Even when I'm really pissed off at someone I'm probably not going to go about writing that on my blog. I figure my interpersonal relationships will always have their ups and downs and committing the downs to pen and ink will serve no useful purpose. Plus I'm not big on airing out my dirty laundry in public. Those always seemed like private matters to me that are best kept amongst those they directly concern.

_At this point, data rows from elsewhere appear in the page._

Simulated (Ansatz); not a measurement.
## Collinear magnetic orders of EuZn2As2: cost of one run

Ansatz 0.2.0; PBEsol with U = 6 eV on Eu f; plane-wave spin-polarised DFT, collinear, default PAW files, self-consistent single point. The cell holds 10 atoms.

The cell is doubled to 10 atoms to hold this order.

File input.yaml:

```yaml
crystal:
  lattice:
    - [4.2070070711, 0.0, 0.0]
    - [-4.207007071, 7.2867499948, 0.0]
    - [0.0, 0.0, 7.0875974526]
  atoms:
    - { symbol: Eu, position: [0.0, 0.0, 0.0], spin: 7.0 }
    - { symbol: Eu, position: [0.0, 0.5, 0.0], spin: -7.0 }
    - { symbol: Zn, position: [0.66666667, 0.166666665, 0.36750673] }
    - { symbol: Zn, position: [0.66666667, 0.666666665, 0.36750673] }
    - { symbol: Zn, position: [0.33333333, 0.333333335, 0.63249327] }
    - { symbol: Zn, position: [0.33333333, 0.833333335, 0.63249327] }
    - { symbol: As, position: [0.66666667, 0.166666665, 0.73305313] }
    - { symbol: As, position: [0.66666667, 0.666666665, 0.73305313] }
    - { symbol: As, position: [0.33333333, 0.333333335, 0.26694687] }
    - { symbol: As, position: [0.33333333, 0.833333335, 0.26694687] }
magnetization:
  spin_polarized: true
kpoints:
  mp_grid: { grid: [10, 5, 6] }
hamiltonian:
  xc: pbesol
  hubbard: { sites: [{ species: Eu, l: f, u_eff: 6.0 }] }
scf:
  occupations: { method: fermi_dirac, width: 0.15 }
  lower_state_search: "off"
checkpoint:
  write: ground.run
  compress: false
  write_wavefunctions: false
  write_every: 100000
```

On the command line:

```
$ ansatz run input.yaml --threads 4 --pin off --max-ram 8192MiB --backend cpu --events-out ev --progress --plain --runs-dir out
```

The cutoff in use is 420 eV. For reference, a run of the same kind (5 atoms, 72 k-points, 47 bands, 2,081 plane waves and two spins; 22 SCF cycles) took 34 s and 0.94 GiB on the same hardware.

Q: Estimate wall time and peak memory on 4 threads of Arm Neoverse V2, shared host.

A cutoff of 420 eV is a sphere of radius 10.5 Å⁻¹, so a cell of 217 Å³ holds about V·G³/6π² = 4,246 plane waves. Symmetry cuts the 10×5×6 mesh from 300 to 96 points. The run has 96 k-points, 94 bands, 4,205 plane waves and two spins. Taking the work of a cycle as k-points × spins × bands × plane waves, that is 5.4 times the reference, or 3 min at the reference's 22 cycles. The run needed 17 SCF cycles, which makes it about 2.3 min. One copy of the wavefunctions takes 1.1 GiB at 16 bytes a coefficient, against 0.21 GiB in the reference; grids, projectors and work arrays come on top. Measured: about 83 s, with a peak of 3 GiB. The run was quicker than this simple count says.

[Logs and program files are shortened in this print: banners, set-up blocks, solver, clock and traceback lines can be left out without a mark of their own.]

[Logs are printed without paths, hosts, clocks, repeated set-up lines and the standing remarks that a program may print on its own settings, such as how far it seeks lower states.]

But right now I'm a pretty crappy combination of depressed and pissed (the American "upset" version, not the English "drunk" version). I'm still stuck with only limited mobility and in a great deal of pain. I'm in a beautiful small town on the south end of Crete that has nothing for me to do (because of my being crippled) except walk slowly and painfully to town, eat, lay on the beach, or stay at the hostel and surf the Internet and lie in bed. I'm getting so sick of this. Furthermore, I can't even be comfortably sociable (which has a certain level of inherent discomfort in it already for me) in the evenings when groups from the hostel get together and drink or go out to dinner because I can't sit. As if things weren't awkward enough for me, hovering over people while they're all sitting around having a good time and I'm standing just feels ridiculous. So I avoid those situations. I went out to breakfast with a group the other day for the sole purpose of being sociable (I wasn't hungry enough for the €4 breakfast buffet we went to), and while it may not have been overly weird to everyone else why I was standing while eating (they all know about my back injury) it still makes me crazy uncomfortable. I was invited to go to dinner with the group yesterday and declined citing the same discomfort, and Jessica decided it was her place to tell me that I'm being anti-social and just using my injury as an excuse. Well she can think that all she wants. But the fact of the matter is I would've loved to have been sociable, but the pain coupled with the awkwardness added to the fact that once again I wasn't hungry and didn't want to spend the money is all the reason why I didn't. My shyness and anti-social tendencies didn't even factor in to that equation.
So right now I'm lying in bed, again, in pain and generally just pissed off at the world that I'm stuck like this. I've been doing my stomach and back exercises religiously, and I think they might be helping but I can't tell because the quantity of pain seems to fluctuate so rapidly with no obvious signs as to why.
I'd love to go on this thing they refer to as the "river walk" which is a 3 hour round trip adventure that includes canyons, rivers, and waterfalls, but I don't really want to go alone so I asked Jessica if she wanted to go with me and her response was "not if you're going to stop every twenty feet". Like I didn't stop and wait for her all the time when we were hiking with in Yosemite and she was significantly more out of shape than me. I'm so damn irritated with everything right now I'm considering just ending my trip early and coming home to recover. I know if I do that I'll kick myself and never forgive myself for not finishing one of my biggest dreams of all time. But it's all just starting to wear on me.
On the lighter side, here's a picture of me standing in front of an olive tree grove in Greece:
And here's a picture of how beautiful the Mediterranean was the day I went swimming:
And here's me standing on the main (and only) strip of Plakias town.
With any luck this will be my last unpleasant journal entry. I expect nothing but sunshine and butterflies from here on out!